In meeting Wendell Culbreath one wonders where this name THE Dubber comes from. This man is real; in this interview, there is no veneer of glamour or self promotion as one expects in most performers who have succeeded on stage and in recordings as well as he has. His story gives us reason to know, why, when he walked into the office before this interview, he could have been anybody, including your next-door neighbor.
This writer met THE Dubber on his first trip to Edgefield, but the memory was not of him but of the poet who accompanied him that day (SilDag is his name and he will be on the program with THE Dub tomorrow at the library – 6:00 p.m. the doors open). SilDag had that feel of a performer and he was remembered. What about Wendell?
Well, once he told in the interview of spending almost all his summers in Edgefield with grandparents, from the time he could leave his parents in D.C. where he grew up until he was out working on his career, and that Edgefield in the summers was one of the best things that could have happened to him in his youth, it came clear that, “He is one of us.”
Culbreath says that he knew, every summer, as school ended, that his parents would say, “All right, time to go to Edgefield to grandmothers’.”
The grandparents are (now deceased): Samuel and Annie Williams; Sam (a former Deputy Sheriff) and Mamie Ross.
Wendell writes his own lyrics and performs, usually, as a one-man band. He explains his music as a “hybrid of Reggae, Blues and Jazz.” And another way to speak of him is “Folk singer.” “A single songwriter,” as he calls it, “who speaks on social and political issues.”
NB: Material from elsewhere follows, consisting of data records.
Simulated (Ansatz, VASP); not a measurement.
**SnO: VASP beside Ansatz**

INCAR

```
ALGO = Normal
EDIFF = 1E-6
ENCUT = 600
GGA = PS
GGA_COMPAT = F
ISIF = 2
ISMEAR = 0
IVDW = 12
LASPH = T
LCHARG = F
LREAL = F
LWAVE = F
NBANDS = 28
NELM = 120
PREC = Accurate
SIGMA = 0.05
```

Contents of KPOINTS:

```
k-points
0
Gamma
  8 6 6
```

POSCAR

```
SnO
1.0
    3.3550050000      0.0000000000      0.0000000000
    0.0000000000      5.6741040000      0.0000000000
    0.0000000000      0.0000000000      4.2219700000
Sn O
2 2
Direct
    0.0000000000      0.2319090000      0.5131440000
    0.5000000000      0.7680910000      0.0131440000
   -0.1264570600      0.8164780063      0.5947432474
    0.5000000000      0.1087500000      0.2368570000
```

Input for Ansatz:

Culbreath, THE Dubber, comes to Edgefield through a grant from S.C. Arts Commission (called “Horizon Edgefield Underserved”) and he brings with him two young people who play strings. They accepted his invitation to join him in concert. Sarah Land, violinist, and Ryan Knott, cellist, both play with the Greenville and Aiken Symphonies and the S.C. Philharmonic Orchestra.
Wendell Culbreath started with the guitar on his own, no real training but his own initiative to teach himself. He developed his talent and spent 10 years in Long Beach, California, nurturing that talent. There he made contact with the “Sublimes,” and their drummer, Marshall Goodman, has remained a colleague who works with him on recordings.
He has traveled abroad, in the UK and France as THE Dubber, and he will be in small town, America –Edgefield — tomorrow night (May 25, at the Edgefield County Library on the Square, at 6:00). He actually spent three years living here with an aunt, Lizzie Williams, before moving on to Columbia, where he is now.
South Carolina and Edgefield are in his blood and it shows in his presence. He spoke of billing the music in his first performance here as “the Dirty South.” Afraid that many misconstrued the meaning, he noted that “dirty south” is a term of endearment. That is all he had to say. A Southerner knows.
Edgefield dirt has to be still on his shoes – so he has gotta’ be good!